University News

Paxson elected to Federal Reserve Bank of Boston board of directors

Role entails representing higher education, private sector interests in implementing Fed policy

By
Senior Staff Writer
Wednesday, January 27, 2016

President Christina Paxson P’19 will serve a three-year term on the board of directors of the Boston Fed. She will help guide policy implementation and offer insight on the bank’s structure to its president.

President Christina Paxson P’19 was elected to the board of directors of the Federal Reserve Bank of Boston, the Boston Fed announced Jan. 12. She will serve through the end of 2017 on the nine-person board representing member banks and the public.

Paxson’s responsibilities will include attending monthly meetings and conference calls, during which the board will review administrative business, oversee local implementation of federal policy and advise the president of the bank on its organizational structure, Paxson said.

Paxson’s experience as both a researcher and administrator makes her a good fit for the role, said Darin Contini, assistant secretary of the Board of Directors. “Most significantly, she’s written on so many economic topics,” he added.

In her role on the board, Paxson represents the business sector and contributes to the group’s geographic and gender diversity, he said.

Paxson will serve as a Class B director at the Boston Fed. Both Class B and C directors represent the public, while Class A directors represent the member banks, Contini said.

Paxson noted that the distinction between the classes brings diversity to the decision-making process during board meetings.

“After receiving a formal nomination from a member bank, Class B directors are elected by a subset of the 63 First District member banks,” wrote Nick Brancaleone, senior communications consultant at the Boston Fed, in an email to The Herald.

Class B and C directors have “less substantive knowledge because we’re not bankers,” Paxson said, but they represent various industries, including higher education, agriculture and health.

“The board, by design, has members that represent the public who are drawn from a wide range of industries,” Paxson said. “Higher education in New England is a major sector of the economy.”

“I do not represent an entity that is regulated by the Federal Reserve. My responsibility is to make sure, to the extent that I can, that the Boston Fed is doing what (it) should,” Paxson said.

Several board directors have gone on to be chairmen or presidents of their respective regional banks, but most return to their primary industries after serving on the board.

Public service is paramount for those who serve on the board, Contini said. He added that after directors leave the board, they tend to remain “fixtures in New England” and continue to give back to the region.

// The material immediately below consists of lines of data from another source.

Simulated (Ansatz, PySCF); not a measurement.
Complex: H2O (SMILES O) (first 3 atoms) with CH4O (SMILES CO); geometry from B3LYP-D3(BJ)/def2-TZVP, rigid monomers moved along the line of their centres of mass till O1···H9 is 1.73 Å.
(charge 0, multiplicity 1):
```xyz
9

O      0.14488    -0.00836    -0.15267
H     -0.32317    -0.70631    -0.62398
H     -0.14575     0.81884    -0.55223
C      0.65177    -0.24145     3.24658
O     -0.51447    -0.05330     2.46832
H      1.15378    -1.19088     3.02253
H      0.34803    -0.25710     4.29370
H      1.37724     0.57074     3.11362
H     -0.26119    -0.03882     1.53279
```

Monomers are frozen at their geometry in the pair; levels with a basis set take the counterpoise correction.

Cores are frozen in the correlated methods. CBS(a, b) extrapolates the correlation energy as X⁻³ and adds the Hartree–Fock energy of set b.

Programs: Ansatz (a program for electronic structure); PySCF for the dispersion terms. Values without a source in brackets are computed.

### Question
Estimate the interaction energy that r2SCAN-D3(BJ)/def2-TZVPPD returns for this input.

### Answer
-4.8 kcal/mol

Paxson said she took the role specifically because she “really like(s) being involved with public service.” She also brings relevant experience to the job, having just finished serving on a small committee overseeing the research division of the World Bank, she said.

Paxson said she kept the University’s best interests in mind when accepting this role. “The more I can learn about how organizations work, the more effective I can be as the president of Brown.”

Correction: A previous version of this article stated that President Christina Paxson’s P’19 term is three years long. In fact, she will serve on the board until the end of 2017. The Herald regrets the error.